BEN: I like your saying on p. 166 about the all things the Advocate will guide the disciples into. The ‘all things’ is not a blank check about anything in the future in general. And the focus will be on explaining the climax of the Christ event in the immediate future— Jesus’ death and res. The Holy Spirit becomes the holy reminder of what Jesus has said and done. We are talking about inspired remembrance not a bunch of new predictions. Nevertheless, elsewhere in the Johannine tradition, particularly in Revelation the work of the Spirit involves prediction not merely of the immediate present and future (Rev. 2-3) but also what will happen thereafter all the way to the return of Christ and the new creation. Why then do you think this Gospel places so much emphasis on the Spirit’s reminding ministry? Is it because the Gospel is the story of Jesus not of the further adventures of the church thereafter? But by that reasoning a text like Mark 13 says much more than just ‘let’s focus on the Christ event’. I agree with the remark on p. 169 that the 4th Gospel is saying “understanding was unavailable, insight inaccessible, wisdom unattainable before the crucifixion of Jesus.” This is not totally true, but in essential ways it is of course true. The real significance of the Christ only came with Spirit-inspired hindsight.

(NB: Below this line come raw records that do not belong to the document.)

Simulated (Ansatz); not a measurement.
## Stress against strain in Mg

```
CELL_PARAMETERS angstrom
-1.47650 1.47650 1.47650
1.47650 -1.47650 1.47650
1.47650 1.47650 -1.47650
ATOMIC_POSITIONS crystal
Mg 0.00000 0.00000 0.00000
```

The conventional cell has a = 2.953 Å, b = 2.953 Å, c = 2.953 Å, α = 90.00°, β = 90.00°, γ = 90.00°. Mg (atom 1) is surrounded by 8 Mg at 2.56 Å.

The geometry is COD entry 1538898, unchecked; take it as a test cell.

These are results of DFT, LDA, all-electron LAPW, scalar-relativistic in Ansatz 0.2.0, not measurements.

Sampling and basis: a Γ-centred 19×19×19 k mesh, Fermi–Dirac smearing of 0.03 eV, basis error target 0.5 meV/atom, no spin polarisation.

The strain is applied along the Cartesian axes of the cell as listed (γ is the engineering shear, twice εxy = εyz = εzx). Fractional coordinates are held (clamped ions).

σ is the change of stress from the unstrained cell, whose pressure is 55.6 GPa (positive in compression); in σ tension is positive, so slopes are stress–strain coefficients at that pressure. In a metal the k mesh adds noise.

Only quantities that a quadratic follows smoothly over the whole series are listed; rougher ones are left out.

JACK: Inspired hindsight. Those are your words, not mine (I think), and I like them immensely. I almost wonder whether the Fourth Gospel places so much emphasis upon Jesus precisely because (persecuted) people wanted to know what would happen. But it was Jesus’ future that mattered, not ours, so the Spirit would lead them not into the truth of our future but the truth of Jesus’ future. I think perhaps nowadays we fail to see how preoccupied the Spirit is with Jesus.
BEN: I entirely agree with you that Acts 2 is not about glossolalia as traditionally defined, or ironically Pentecost is not about what moderns call a Pentecostal experience. No, the grammar is pretty clear (‘we heard them speaking in our own tongues’) it is about what my Greek students regularly pray for— ‘dear Lord please let me miraculous be able to know and speak in this foreign language’. I do think however Paul is talking about speaking in angelic tongues in 1 Corinthians. Would you agree?
JACK: Yes. Paul is describing something different. Frankly, and I am being incautious here, I think Paul would have been happy never to mention speaking in tongues, or glossolalia. But the Corinthians made such a muck of it that he had to. Speaking in tongues is not mentioned in the list of spiritual gifts in Romans 12. This is instructive. I think he had to clean up the mess in Corinth—but did so reluctantly. (By the way, I wrote the entry on glossolalia in the New Interpreter’s Dictionary of the Bible, and I deal with some of this there.)